Let me use the decay of a $\pi^0$ into $\gamma\gamma$ at rest in Alice and Bob's frame as example, so we have something slightly concrete to hold on to...
Two photons emerge in opposite directions

yes
one has nothing to do with the other. Any simultaneous measurement of $E$ and $t$ is subject to the uncertainty principle.
I don't know what you mean with the 'resolve' part, but yes: two photons,
Here we are leaving my personal comfort zone, but there are considerations here. You know what entanglement is ?
Duly noted. And somewhat noticeable.

what would cancel ?
In my example Charlie wouldn't observe a thing.

My best sincere guess is that you mix up different views: wave, photon in particular.
My pleasure. I hope a theoretician steps in and enlightens us all a little better, without becoming as hard to follow as you are in some of these quotes (no insult intended: aiming high and reaching for the stars is commendable).
Huh ?

3. Jan 19, 2017

### _PJ_

Thansk for this, can you offer any elaboration on this, since in my limitied understanding a photon IS a disturbance in the EM field... (I'm highlighting my misunderstanding, and seeking to learn a bit more here, not at all doubting or criticising your knowledge)

It was more of a joke really. But conveying the idea that A and B massenergy contributions (to ensure the light takes exactly the same time and they are precisely equidistant - no issues with geometry by potential wells around them etc) are equal was easier to make that just zero for them both.

I had skipped a step to the energy by the notion that the specific location lead to uncertainty in the velocity = uncertainty in momentum = uncertainty in energy (At least that was my thought process)

Either way, you're quite right and the E and t uncertainty relation is is something I'd completely neglected. Fortunately, though the end result is the same. The two can agree on the timing of their measurements (by virtue of ensuring they are equidistant from the source) - but the energy will be uncertain!

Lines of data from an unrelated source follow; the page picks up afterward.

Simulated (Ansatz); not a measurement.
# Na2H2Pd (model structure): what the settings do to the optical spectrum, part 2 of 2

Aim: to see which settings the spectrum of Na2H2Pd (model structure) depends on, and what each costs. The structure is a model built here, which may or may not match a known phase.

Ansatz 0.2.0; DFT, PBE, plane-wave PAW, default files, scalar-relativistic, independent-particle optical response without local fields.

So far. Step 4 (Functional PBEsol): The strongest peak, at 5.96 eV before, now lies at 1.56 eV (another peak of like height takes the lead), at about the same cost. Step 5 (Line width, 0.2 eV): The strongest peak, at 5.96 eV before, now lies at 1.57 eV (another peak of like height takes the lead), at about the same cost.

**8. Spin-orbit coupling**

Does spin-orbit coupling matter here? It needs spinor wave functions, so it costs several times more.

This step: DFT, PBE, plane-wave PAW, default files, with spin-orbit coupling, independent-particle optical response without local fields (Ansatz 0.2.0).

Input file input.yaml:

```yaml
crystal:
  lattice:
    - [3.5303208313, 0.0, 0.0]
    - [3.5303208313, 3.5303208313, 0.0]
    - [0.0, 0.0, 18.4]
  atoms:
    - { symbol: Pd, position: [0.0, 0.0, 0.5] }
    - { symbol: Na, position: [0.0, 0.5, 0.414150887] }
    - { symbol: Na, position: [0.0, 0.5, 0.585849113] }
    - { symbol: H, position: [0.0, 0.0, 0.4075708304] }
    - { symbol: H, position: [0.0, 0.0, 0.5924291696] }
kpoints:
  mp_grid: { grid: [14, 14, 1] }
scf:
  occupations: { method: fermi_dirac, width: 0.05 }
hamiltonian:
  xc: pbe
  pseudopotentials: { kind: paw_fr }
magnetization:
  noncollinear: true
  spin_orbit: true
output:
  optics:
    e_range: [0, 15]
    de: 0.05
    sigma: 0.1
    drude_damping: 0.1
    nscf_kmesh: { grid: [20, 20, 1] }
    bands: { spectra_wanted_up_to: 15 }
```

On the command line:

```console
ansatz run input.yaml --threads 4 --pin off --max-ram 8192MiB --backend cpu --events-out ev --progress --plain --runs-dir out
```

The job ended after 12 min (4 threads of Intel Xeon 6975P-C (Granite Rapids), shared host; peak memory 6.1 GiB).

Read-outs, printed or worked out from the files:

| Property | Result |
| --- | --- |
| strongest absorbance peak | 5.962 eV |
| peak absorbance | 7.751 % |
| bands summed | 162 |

The entanglement I refer to is the quantum entanglement by virtue of the two photons individually detected by A and B having been created together by a single process.
My misgivings of the nature of a photon as wave I had thought might pose some relevance with this regard.

4. Jan 19, 2017

### BvU

Check out a few of the related links at the bottom. I think PF contains a lot of good info on this, but I don't have the most interesting ones at hand. Look around. We do a lot of physics with 1D wave packets and pretend they 'are' photons without hesitation. But 'how wide is a photon' triggers a whole discussion.

For photons $E=pc$ so the equals signs hold.

5. Jan 19, 2017

### _PJ_

Thanks so much! Really very helpful :)